By: Nick Gambino
A federal judge has put a sock in the debate over whether AI art has any legal legs to stand on. Beryl Howell, a U.S. District Judge, ruled that AI-generated artwork can’t be copyrighted under current U.S. copyright law.
The ruling was issued as a response to a lawsuit brought by AI guy Stephen Thaler. He filed the suit against the U.S. Copyright Office after they denied his copyright filing for a piece of art generated by his Creativity Machine.
“In the absence of any human involvement in the creation of the work, the clear and straightforward answer is the one given by the Registrar: No,” Howell’s 15-page ruling states.
Thaler listed the AI bot as the author and, as the owner of the machine, he requested the copyright be transferred to him.
Common sense and current U.S. Copyright law dictate that a machine cannot author anything. Titles like “author” or “creator” suggest that they are alive and human. To list oneself as the owner of the machine immediately deads the argument as to whether the “author” is alive, but it also admits the owner did not himself create anything.
The art piece in question is a computer-generated image titled “A Recent Entrance to Paradise.” Now, I’m no art critic or connoisseur, but if I had to choose words to describe the piece I’d use “reductive” and “basic.” The quality of the art, of course, is not the basis for whether or not it’s eligible for copyright protection.
If the federal judge had sided with Thaler there would be assumedly no limit to how many AI-generated images would make their way to the Copyright Office for approval. These machines can produce products at a mad rate and require little to no effort on the owner’s part.
A favorable ruling may have also had an impact on Hollywood’s use of AI to make movies, a point of contention in the ongoing labor strikes. The WGA is currently in their fourth month on strike and SAG-AFTRA in their second because the AMPTP has refused to negotiate in good faith.

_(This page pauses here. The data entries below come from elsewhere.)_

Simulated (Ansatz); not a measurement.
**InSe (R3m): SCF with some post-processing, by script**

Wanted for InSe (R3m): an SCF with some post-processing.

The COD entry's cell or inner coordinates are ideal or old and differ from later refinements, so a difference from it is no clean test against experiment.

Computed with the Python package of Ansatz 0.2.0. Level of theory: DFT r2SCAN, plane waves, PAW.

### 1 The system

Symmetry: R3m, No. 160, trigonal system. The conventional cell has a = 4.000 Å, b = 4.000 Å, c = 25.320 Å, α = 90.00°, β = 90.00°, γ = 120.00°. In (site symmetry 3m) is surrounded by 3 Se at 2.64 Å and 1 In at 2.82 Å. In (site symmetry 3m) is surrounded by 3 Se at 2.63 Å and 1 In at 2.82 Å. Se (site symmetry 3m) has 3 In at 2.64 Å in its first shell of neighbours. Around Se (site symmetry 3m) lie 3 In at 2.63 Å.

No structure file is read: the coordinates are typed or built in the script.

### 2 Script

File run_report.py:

Howell did state that we are fast coming upon a new state of affairs in copyright law owing to rapidly advancing AI technology and overlap created by humans using it as a tool. This poses a challenge as to how much human input is necessary to issue a copyright.
All of these rules and laws and even civilization itself is an arbitrary constructed by us to fill the void of “nothing much to do.” We create these games and systems to give us something to do. If we just hand over an entire field of endeavor like art to the machines, what’s the point? I think the spirit of living gets lost in the manic drive to create intelligent technology.